I witnessed Motorpsycho deliver an awe-inspiring concert only two days before, but they would be quickly forgotten as Crippled Black Phoenix burned through one of the best concerts I’d ever seen. The British band, led by Justin Greaves (formerly of Electric Wizard and Iron Monkey), has become one of the premier European prog rock bands today. Their recent record (Mankind) The Crafty Ape is the perfect fusion of Pink Floyd‘s epic scope and Led Zeppelin‘s hard-hitting groove.
Their setup on stage, with militant anarchist banners behind the drum kit reminded me of British sci-fi from the eighties; near-future visions of a totalitarian society. That fit well with the band’s aestethic, though. They’ve always been faithful to the underground and throughout the evening they reminded us of this with songs that remain strongly anti-establishment. OWS, indeed.
The band entered the small stage to the sampled sound of a girl choir. The seven-man strong band quickly shed this angelic feel as they launched into the robotic intro from their latest record; “Nothing (We Are)”. They let of a strong sense of communal spirit, even though Justin Greaves is the band’s sole remaining founding member. The band were in a good mood, and mocked their own petty errors with ease; a faulty pedal and mic stand turned into “we bring demons to the proceedings”, while the Journey song “Of A Lifetime” was introduced as a song “from back when they still were a good band”. Their mix of progressive/post rock, the anti-establishment topics and their outgoing mood gave me a feeling of seeing the good-humoured little brother of Godspeed You(!) Black Emperor and other bands from the Constellation roster.
What blew me away was the crystal-clear-yet-heavier-than-thou sound. This blended with great mood lighting to set the stage for the band as they continued their run through (Mankind) The Crafty Ape with “The Heart Of Every Country” and “Get Down And Live With It”. Their darkened muscle rock enveloped the crowd in a tight grip and didn’t let go until over two hours later. The songs were securely fastened by the solid rhythm section which made it possible for Justin Greaves to let the Karl Dematas guitar shine. This night he was one of the definite highlights with dazzling fretwork and blistering solos that connected the band’s love for seventies progressive rock with more traditional hard rock and heavy metal.
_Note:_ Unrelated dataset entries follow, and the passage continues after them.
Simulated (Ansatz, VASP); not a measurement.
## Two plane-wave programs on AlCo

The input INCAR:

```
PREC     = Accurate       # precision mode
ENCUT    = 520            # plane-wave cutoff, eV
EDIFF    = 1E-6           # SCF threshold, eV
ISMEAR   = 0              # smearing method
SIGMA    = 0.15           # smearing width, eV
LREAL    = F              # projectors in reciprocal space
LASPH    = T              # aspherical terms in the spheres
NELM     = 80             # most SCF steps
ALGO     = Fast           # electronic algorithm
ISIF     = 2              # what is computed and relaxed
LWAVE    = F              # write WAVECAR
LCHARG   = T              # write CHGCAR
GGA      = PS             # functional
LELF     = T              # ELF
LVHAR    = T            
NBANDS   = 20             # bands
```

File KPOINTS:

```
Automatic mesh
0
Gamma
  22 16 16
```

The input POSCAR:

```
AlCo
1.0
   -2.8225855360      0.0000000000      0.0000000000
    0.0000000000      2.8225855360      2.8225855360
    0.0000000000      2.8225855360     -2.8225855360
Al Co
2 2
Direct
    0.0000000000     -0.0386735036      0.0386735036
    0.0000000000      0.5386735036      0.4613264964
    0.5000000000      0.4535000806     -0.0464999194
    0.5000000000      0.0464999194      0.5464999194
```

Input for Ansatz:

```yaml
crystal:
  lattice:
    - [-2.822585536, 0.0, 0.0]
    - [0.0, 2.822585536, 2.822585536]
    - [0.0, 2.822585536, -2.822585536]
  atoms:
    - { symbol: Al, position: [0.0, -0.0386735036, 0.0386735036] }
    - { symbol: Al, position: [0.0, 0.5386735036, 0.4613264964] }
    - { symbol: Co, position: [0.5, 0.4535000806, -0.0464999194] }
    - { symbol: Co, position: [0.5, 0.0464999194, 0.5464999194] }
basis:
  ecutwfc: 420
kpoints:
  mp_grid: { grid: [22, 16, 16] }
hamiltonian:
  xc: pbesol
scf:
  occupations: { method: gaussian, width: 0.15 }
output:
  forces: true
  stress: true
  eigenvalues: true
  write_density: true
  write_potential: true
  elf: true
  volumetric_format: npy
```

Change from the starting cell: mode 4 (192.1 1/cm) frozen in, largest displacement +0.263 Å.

But Crippled Black Phoenix is more than loud guitars; the band’s primary asset is atmosphere. It doesn’t matter if they rock like Deep Purple in ’72, or have a quiet, bluesy session that just as easily could have happened in a dark club in Birmingham in ’69—it’s easy to be transported back in time. The band shares vocal duties, but most songs are led by singer Joe Volk, who looks like a member of Scottish rock band Franz Ferdinand with a hoarse voice reminiscent of WASP‘s Blackie Lawless. Demata and Greaves’ fitting backing vocals give a little extra punch, while pianist Miriam Wolf adds sleek dimension. As their brilliant set drew to an end, Crippled Black Phoenix took it up a notch and launched into the transcendental duo of “Rise Up And Fight” and “Burnt Reynolds”, blazing a swathe of smiles as far as the eye could see, before their inevitable rebirth through ash.